The team’s second priority should be helping residents who wish to own their system (which maximizes lifetime cost savings and increases property values) access affordable capital. The team can start by familiarizing themselves with the types of solar loans offered locally. The three primary types of secured solar loans, where the solar PV system is secured to an asset as collateral for the borrowed money, are:

  • Solar system–secured loans:

    These are the most common loans and use the solar PV system as collateral for the money borrowed. So, if the homeowner defaults on their payment, the lender can remove the solar PV system.

  • Home improvement loans:

    These include home equity installment loans, fixed-term loans based on the equity in the home (i.e., second mortgages), and home equity lines of credit (revolving credit lines with a draw period and repayment period, similar to credit cards).

  • Home refinancing loans:

    These are specific to homeowners looking to refinance their home for better terms, including government-sponsored enterprises such as Fannie Mae’s HomeStyle Energy Mortgage and Freddie Mac’s GreenCHOICE mortgage, both of which allow borrowers to finance up to 15% of their property’s value to pay for solar.

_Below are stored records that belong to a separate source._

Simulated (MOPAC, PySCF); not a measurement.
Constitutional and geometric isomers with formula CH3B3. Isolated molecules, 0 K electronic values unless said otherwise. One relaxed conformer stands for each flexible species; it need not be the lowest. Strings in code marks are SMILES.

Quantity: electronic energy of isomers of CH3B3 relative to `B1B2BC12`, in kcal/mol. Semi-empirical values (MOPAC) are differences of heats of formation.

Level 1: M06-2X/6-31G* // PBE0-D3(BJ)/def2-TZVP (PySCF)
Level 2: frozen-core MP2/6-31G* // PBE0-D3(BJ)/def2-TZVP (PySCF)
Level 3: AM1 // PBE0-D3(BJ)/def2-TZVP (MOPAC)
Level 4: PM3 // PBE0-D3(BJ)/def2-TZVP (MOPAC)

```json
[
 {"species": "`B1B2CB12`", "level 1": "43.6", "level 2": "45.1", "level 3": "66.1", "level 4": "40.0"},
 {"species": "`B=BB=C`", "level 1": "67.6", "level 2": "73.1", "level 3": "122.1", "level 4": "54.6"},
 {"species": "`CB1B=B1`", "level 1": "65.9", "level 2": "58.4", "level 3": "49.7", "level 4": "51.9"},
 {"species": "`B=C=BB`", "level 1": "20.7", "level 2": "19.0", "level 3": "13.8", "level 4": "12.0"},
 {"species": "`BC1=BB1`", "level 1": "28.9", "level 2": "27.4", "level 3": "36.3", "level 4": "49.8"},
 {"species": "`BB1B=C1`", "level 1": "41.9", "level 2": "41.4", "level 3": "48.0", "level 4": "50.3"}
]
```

The Solarize team can integrate solar loan offerings into its campaign by partnering with a mission-aligned financial institution (FI), such as a community development financial institution or credit union, that offers better loan terms than standard banks. Teams can also identify FIs that are minority -owned or -serving FIs (e.g., Black-owned banks) to further increase marginalized residents’ trust in a Solarize campaign and strengthen its community-empowerment impact. When researching these FIs, teams should compare the loan terms and conditions across providers. Three types of FIs to consider partnering with include:

  • Local FIs:

    Local governments may have FIs in their state focused on clean energy deployment for lower-income residents, such as the Solar and Energy Loan Fund, which provides primarily Florida residents with unsecured home improvement loans. These unsecured solar loans typically have a 3- to 10-year term at a 5%–10% interest rate with no minimum credit score requirements.

  • National FIs:

    If there is not a local FI that can offer affordable rates, the local government may consider partnering with a national FI, such as the Clean Energy Credit Union. Its solar electric loans are secured to the solar equipment and include a 5%–5.5% interest rate over a 12- to 20-year term. Although standard eligibility requirements include a minimum FICO score of 680 and a maximum debt-to-income ratio of 41%, the credit union does approve homeowners outside of the standard bands on a case-by-case basis.

  • National and local FIs:

    If a local mission-aligned FI does not offer solar-related loans, the local government could consider partnering with a national FI, such as Inclusive Prosperity Capital. Its Smart-E Loan Program is a national platform that provides contractor oversight and outreach support for local FIs to integrate into their lending offerings. The program provides 5- to 20-year loans at a 4.5%–7% interest rate while accommodating credit-challenged borrowers (FICO scores 580 or higher) and leveraging a loan loss reserve (LLR).

Suggested Next Steps:

Identify potential FIs to partner with for a Solarize campaign. Consider using Part 2 of RMI’s forthcoming Inclusive Solarize Campaign: Developing LMI Financial Solutions Worksheet for assistance.